Click the link to read the article on the Inside Climate News website (Tina Deines):
April 21, 2026
As the Rio Grande dries out months early, water managers look to blessings, prayers and groundwater to save the acequias that have spread water, history and culture to farmers and families since the 16th century.
On a sunny spring morning at the end of March, a woman raised her little girl above an irrigation ditch that runs just west of the Rio Grande in Albuquerque’s South Valley. The toddler, with a braided head piece crowning her long, brown hair and artificial flowers around her neck, enthusiastically tossed an assortment of colored petals into the water below as a small crowd cheered.
It was part of a blessing ceremony at the headwaters of the Atrisco Acequia Madre (Atrisco Mother Ditch)—considered to be the oldest and most important of these irrigation canals in the area—during “Primera Agua,” an annual celebration that commemorates the first water flow of the season.
The day, sponsored by the Center for Social Sustainable Systems (CESSOS), a local advocacy group, was filled with traditional dances, songs, chants, blessings and speeches about community. But it also included acknowledgments of the water challenges that New Mexico faces.
This year, New Mexicans are confronting record-low snowpack, which is essential for supplying an even flow of water into acequia systems. Record heat isn’t helping, as it accelerates evaporation throughout New Mexico waterways and has contributed to an early melt off of the already thin snowpack.

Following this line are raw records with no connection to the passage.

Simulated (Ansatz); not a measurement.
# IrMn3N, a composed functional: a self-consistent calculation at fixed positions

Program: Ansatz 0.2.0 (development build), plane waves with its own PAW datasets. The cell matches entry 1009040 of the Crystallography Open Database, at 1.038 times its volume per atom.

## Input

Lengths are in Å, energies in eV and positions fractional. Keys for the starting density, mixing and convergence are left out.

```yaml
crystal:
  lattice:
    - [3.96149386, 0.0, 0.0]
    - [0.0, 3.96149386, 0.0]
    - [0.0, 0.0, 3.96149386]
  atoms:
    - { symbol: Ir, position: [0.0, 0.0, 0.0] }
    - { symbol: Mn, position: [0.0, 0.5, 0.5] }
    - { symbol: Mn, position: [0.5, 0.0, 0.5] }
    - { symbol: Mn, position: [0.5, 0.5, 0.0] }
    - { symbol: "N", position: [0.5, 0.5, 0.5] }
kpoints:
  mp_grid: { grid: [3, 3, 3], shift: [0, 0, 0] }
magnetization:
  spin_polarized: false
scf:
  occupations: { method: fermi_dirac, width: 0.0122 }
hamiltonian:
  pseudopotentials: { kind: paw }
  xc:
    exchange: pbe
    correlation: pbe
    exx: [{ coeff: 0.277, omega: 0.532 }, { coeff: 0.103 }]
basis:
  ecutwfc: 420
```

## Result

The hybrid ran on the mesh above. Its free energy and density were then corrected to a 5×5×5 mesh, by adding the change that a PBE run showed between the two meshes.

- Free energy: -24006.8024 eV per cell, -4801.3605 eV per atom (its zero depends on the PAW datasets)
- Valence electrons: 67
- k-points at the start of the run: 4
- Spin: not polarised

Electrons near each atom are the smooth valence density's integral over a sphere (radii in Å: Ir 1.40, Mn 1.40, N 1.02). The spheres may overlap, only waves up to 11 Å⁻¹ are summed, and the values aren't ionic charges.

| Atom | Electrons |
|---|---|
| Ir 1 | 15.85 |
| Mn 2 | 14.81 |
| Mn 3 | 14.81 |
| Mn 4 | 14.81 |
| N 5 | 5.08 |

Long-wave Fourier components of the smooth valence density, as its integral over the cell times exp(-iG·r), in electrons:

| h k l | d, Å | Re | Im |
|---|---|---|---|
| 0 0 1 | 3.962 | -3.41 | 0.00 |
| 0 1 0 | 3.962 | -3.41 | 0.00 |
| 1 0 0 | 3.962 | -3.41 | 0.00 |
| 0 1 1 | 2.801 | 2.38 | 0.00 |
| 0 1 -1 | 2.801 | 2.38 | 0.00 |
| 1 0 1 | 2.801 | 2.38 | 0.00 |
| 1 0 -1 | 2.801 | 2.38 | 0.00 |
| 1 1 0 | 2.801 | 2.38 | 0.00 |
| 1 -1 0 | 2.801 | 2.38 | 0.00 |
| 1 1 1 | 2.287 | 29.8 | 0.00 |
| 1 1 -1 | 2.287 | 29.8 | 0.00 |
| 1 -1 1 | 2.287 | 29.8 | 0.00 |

At the March 29 Primera Agua event, temperatures were 14 degrees Fahrenheit above average in Albuquerque, and about a week earlier, the city set a record for the earliest 90-degree day of the year. Like much of the West, the city also experienced its warmest winter on record.
“Every year seems like it’s a new bar in terms of the record low,” Paul Tashjian, director of freshwater conservation for Audubon Southwest, said of the low water levels that were already hitting the state in late March. “But this year is almost like that on steroids…It’s not a pretty picture.”

“It’s in Your Blood”
New Mexico’s acequias date back to the late 16th century, when the Spanish colonized the region. By 1700, what would become New Mexico had around 60 of these community-managed irrigation ditches. Today, there are more than 700 active acequias in the state, many of them concentrated in Northern New Mexico.
The man-made, gravity-fed earthen canals transport snowmelt and river water to fields for flood irrigation. They each have a governing body called a “mayordomo” or “ditch boss” and elected commissioners who oversee maintenance, water distribution and conflict resolution.
Some areas have seen traditional acequias absorbed into larger water conservancy districts. The Middle Rio Grande Conservancy District (MRGCD), for instance, covers a 150-mile stretch of the Rio Grande from Cochiti to Bosque del Apache. Here, MRGCD diverts water from the river to the agency’s irrigation system, which delivers it to acequia headgates, where local groups take over.
Most acequias across the state, however, still operate as individual political subdivisions.
Dawn Nieto Gouy grew up in Albuquerque’s historic Los Duranes, a neighborhood where acequias such as the Duranes Lateral run alongside homes and agricultural fields.
“It’s in your blood. It’s in your soul,” Nieto Gouy said, describing the cultural significance of these waterways. She recalled playing with her best friend alongside an acequia near her home as a child.
“It was like I would spend almost a lifetime in a day getting from our house to the end, meeting at the acequia, running around barefoot and playing and bathing, doing whatever we did there,” she said. “And then the days would just run away from us.”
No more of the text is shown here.